Fill plot holes, build irresistible worlds, and avoid "word salad"through the meticulous accumulation of detail.
Has anyone ever told you that “there’s a lot going on in your story”? And did your heart sink when you realized they really meant, “There’s too much going on in your story”?
I’ve been there. I totally get the impulse to kitchen-sink a plot. I’m still trying to define the contours of my story, still trying to figure out what the heck it’s about. And it feels good to add elements to the storyline when you tire of the ones that are already there.
But when there’s too much unrelated stuff going on, the reader doesn’t know where to look or what to focus on; the details are disparate and the cast of characters biblical in size. Every new idea that’s introduced—only to be forgotten for the duration of the story—doesn’t add to the plot, increase emotional heat, or create intrigue. It only causes confusion and frustration in the reader.
Let’s say your writing practice is a picnic, and your story is inside a picnic basket. While preparing your lunch, you look inside your basket and see a beautiful loaf of bread, some prosciutto, and parmesan cheese. To complete the meal, would you grab matches, anchovies, and dish soap? Or, would you carefully select olive oil, balsamic and arugula? Sorry for the bougie example, but you get my drift: You want to select details that complete your story sandwich, rather than stuff your basket full of disparate items that, while perhaps adding some excitement in the moment, don’t complete the meal.
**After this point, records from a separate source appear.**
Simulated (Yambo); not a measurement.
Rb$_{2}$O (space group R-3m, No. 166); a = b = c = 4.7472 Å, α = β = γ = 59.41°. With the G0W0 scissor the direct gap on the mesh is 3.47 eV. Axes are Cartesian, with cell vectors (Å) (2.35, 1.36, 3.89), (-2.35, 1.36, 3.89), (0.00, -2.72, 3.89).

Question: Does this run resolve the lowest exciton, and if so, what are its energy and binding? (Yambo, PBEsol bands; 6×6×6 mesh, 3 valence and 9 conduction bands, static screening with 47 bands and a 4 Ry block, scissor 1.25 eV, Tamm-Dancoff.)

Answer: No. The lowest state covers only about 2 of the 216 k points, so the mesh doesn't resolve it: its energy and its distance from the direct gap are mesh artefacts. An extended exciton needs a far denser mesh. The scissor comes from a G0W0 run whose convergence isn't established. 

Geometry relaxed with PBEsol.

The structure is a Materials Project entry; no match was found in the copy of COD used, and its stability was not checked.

Pick and choose your ingredients by carefully accumulating detail rather than foraging for it willy-nilly. Doing so from page one, draft one, guarantees a more cohesive story, as well as fewer rewrites. A win-win! The only thing that suffers is that panicky feeling you get when you hit a wall and don’t know what else to write about, and we don’t want to feed that beast, anyway. You’ve got to work through it—practically, logically, and calmly.
Pick and choose your ingredients by carefully
accumulating detail rather than foraging for it willy-nilly.
Example One: Word Salad
A crash from the neighbor’s yard startled Zach into action. He picked up a giant rock and tiptoed toward the fence. Leaning down to peer between the slats, he saw the house, a Victorian affair right out of a gothic romance—complete with turrets, a heather-strewn garden, and a brass mail slot overflowing with letters. In the yard, Mrs. Grady was playing with her dog Dooly, with a cup of tea in one hand and a slobbery tennis ball in the other. Zach stood to his full height and called out to her. She gave him a bright smile and waved him over. Mr. Grady, her old bastard of a husband, appeared on the front porch scowling and polishing his handgun. Through the front door, Zach spotted the couple’s teenage granddaughters: Mazy and Allison, fraternal twins, one blessed with good looks and the other with the face of a bulldog. Zach considered asking Mazy to go with him to the local diner, but decided against it. She’d insist on bringing Allison, and he just couldn’t stomach such an ungodly threesome right now.
Example Two: Word Picnic
A crash from the neighbor’s yard startled Zach into action. He picked up a giant rock and tiptoed toward the fence. Leaning in to peer between the slats, he saw that the house—a 1920s arts and crafts affair—was in complete disarray, and Mrs. Grady was standing on the front porch staring blankly up at the sky. A pot of fuchsia lay shattered at her feet and, curiously, playing cards were strewn all over the lawn. Zach knew Mrs. Grady enjoyed gin-rummy, and was known to force her husband into a game now and then. But where the hell was he now? The rock felt rough and heavy in Zach's hand. I’ll hold onto it for the time being, he thought, at least until I get eyes on that old bastard.
While it’s tough to illustrate a lack of story accumulation in a short paragraph (although this problem does have a sentence-level cousin called “overwriting”), these examples demonstrate that a story can provide great relief when it remembers its core details. While the Word Salad version has lots of plot potential, there is simply too much going on.
In contrast, the Word Picnic example has a stronger sense of place, establishes character, and can actually create more tension by building on what’s already there. The writer took care not to forget about the rock in Zach’s hand, nor the fact that he’s investigating a strange crash from next door. As the writer continues, she’ll also likely give us more of Mr. Grady, who’s been introduced as a shady character who may or may not prove to be the cause of said crash, and a malevolent force in the larger arc of the story.
The Word Picnic example has a stronger sense of place, establishes character,and can actually create more tension
by building on what's already there.
As you draft, especially if you’re a pantster, think about revisiting ideas you’ve already committed to the page. The great news is that the accumulation of related details can still be a creative endeavor, arguably working the brain much harder than random ideation. Imagine drawing a rough perimeter around your writing play yard. Once you’ve drawn that perimeter, there’s still a ton of room to play. You can still think “outside the box” while remaining inside the circle of the story. In my opinion, locating related details and finding the path between linked ideas is way more fun than throwing arbitrary ideas at the wall.
But the best reason for building a delicious word picnic is a matter of practicality: Whatever you half-ass today, you’ll end up paying for tomorrow.